I'm currently trying to experiment with signals in C by using them to control a child process created with the fork() method. Essentially, I have a child process running the "yes" command from the linux terminal (this command just prints "y" and a newline until it is terminated). I want to be able to pause/resume this process with CTRL-Z. This is what i've got right now:

#include <signal.h>
#include <stdio.h>
#include <stdlib.h>
pid_t CHILD_PROCESS;
pid_t PARENT_PROCESS;
int isPaused;
void pause_handler(int signo){
  if(!isPaused){  
    printf("Ctrl-Z pressed. Pausing child.\n");
    isPaused = 1;
    kill(CHILD_PROCESS,SIGSTOP);
  }
  else if(isPaused){
   printf("\nCtrl-Z pressed. Resuming child.\n");
   kill(CHILD_PROCESS,SIGCONT);
   isPaused = 0;
  }
}

int main(int argc, char** argv){
  pid_t pid;
  PARENT_PROCESS = getpid();
  pid = fork();
  if(pid == 0){
    system("yes");
  }
  isPaused = 0;
  if(pid > 0){
    signal(SIGTSTP, SIG_IGN);
    signal(SIGSTOP, SIG_IGN);
    CHILD_PROCESS = pid;
    while(1){
      if(signal(SIGTSTP,pause_handler) == SIG_ERR){
        printf("Signal Failure");
      }
    }
  }
}

When I run this, I can get "Ctrl-Z pressed. Pausing child." to print to console by pressing CTRL-Z, and I can get "Ctrl-Z pressed. Resuming child." to print to the console by pressing CTRL-Z again. However, it doesn't actually resume printing "y" over and over again. Any ideas as to why the child process isn't resuming?

As it turns out, system has an implicit fork call within it, so the PID that gets stored in CHILD_PROCESS ends up not actually being the child process, and instead an intermediate one.

From man 3 system :

   The  system()  library  function uses fork(2) to create a child process
   that executes the shell command specified in command using execl(3)  as
   follows:

       execl("/bin/sh", "sh", "-c", command, (char *) 0);

   system() returns after the command has been completed.

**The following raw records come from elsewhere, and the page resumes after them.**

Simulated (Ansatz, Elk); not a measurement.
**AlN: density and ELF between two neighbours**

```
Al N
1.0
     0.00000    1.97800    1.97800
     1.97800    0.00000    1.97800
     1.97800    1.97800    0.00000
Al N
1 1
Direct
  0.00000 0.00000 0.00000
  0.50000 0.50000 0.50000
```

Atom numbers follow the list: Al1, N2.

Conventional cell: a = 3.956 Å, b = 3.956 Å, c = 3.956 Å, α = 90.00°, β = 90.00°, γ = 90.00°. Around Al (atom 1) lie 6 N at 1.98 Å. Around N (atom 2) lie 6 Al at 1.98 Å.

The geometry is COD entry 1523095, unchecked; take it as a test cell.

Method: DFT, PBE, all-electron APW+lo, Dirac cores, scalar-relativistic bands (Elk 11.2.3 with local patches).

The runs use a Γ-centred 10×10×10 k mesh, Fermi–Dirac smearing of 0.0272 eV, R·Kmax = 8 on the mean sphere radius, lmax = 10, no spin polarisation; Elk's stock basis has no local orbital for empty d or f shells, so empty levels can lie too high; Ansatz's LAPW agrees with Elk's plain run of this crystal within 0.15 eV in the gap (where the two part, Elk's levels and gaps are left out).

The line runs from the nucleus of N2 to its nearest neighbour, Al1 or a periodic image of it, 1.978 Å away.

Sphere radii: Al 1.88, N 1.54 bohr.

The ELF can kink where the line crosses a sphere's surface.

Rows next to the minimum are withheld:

So, if we replace the system("yes") call with execl("/bin/sh", "sh", "-c", "yes", NULL) , then we avoid this extra fork and the program functions as desired.


The only other issue is that, by I comment I found on this post , using printf within a signal handler is undefined behavior. Not an issue to worry about here, but something to keep in mind for future code!